Openreach have now confirmed the rumoured price indication of £1,500 for an average “FTTP on demand” connection. This example includes £1,000 contribution towards the cost of running fibre optic cable for 500m, plus the £500 fixed installation fee. Once connected, stable download speeds of 40 Mbps, 80 Mbps, 110 Mbps, 220 Mbps and 330 Mbps should be available. At the lower end, monthly fees should be comparable to FTTC services, rising to perhaps around £80 per month for the fastest service (330 Mbps downstream and 30 Mbps upstream). This is how BT announced the price indication:
FTTP on Demand offers downstream speeds of 330Mbit/s and upstream speeds of 30Mbit/s, and will be available to premises served by GEA-FTTC enabled cabinets for the first time – not just from those exchanges that currently offer FTTP. FTTP on Demand is expected to be of most interest to small and medium sized businesses who may wish to take advantage of the faster speeds on offer. As Openreach has previously indicated, CPs will be charged a distance based construction charge for FTTP on Demand due to the extra work involved in providing a direct fibre connection. These charges are currently being finalised and will be released closer to the launch date. They will be based on a series of price bands relating to the distance between the premise and the NGA Aggregation Node. Premises are on average around 500m away from an NGA Aggregation Node and will incur a charge of around a £1,000. Those that are closer will face a lesser charge and those further away a higher one. This is in addition to an installation fee of £500 for the service.

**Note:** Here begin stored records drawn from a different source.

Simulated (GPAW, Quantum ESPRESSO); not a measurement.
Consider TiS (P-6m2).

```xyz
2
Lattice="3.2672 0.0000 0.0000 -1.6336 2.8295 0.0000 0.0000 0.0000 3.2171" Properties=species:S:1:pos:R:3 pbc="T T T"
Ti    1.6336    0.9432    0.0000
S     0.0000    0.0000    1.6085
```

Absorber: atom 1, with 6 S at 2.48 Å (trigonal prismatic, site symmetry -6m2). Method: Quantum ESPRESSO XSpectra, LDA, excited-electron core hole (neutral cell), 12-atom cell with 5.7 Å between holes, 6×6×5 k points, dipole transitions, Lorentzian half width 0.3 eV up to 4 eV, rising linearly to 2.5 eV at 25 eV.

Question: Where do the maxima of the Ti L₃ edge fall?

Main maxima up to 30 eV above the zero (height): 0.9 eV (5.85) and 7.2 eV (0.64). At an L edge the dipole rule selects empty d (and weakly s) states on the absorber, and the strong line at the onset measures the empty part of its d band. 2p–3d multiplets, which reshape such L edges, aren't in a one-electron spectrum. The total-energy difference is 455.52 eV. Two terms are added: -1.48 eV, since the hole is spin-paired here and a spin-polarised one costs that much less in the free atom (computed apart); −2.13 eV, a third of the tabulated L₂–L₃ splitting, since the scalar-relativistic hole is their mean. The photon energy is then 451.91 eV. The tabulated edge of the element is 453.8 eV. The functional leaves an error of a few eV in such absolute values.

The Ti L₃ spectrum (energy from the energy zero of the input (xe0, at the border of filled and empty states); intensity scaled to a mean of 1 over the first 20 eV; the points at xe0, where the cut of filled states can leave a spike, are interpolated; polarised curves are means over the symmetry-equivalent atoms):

The full text of the briefing can be found here, and more in depth interpretation by ThinkBroadband here. Openreach hope to launch the product soon after the phase 2 pilot ends in April 2013. Residential customers currently able to get “superfast” speeds on FTTC services are unlikely to be interested at those prices. But those more than 1km from their FTTC cabinet, who can afford the 4 figure costs, may finally be able to get the fast and reliable broadband connection they want, especially if working from home.
Meanwhile, all Surrey County Council (SCC) contacts have failed to respond to my request for details of what their contract with BT will deliver for those of us unable to get “superfast” speeds (e.g. 24Mbps) from BT’s FTTC services. All we have been told by SCC is that “nearly 100%” of premises will be connected to a FTTC enabled cabinet, and that they will investigate solutions for the few exceptions. This completely fails to address the large numbers who will have so called “fibre” services available, but are too far from their cabinet for this to be of much benefit. Will we eventually be told that we must each pay thousands for “FTTP on demand”, or be left behind?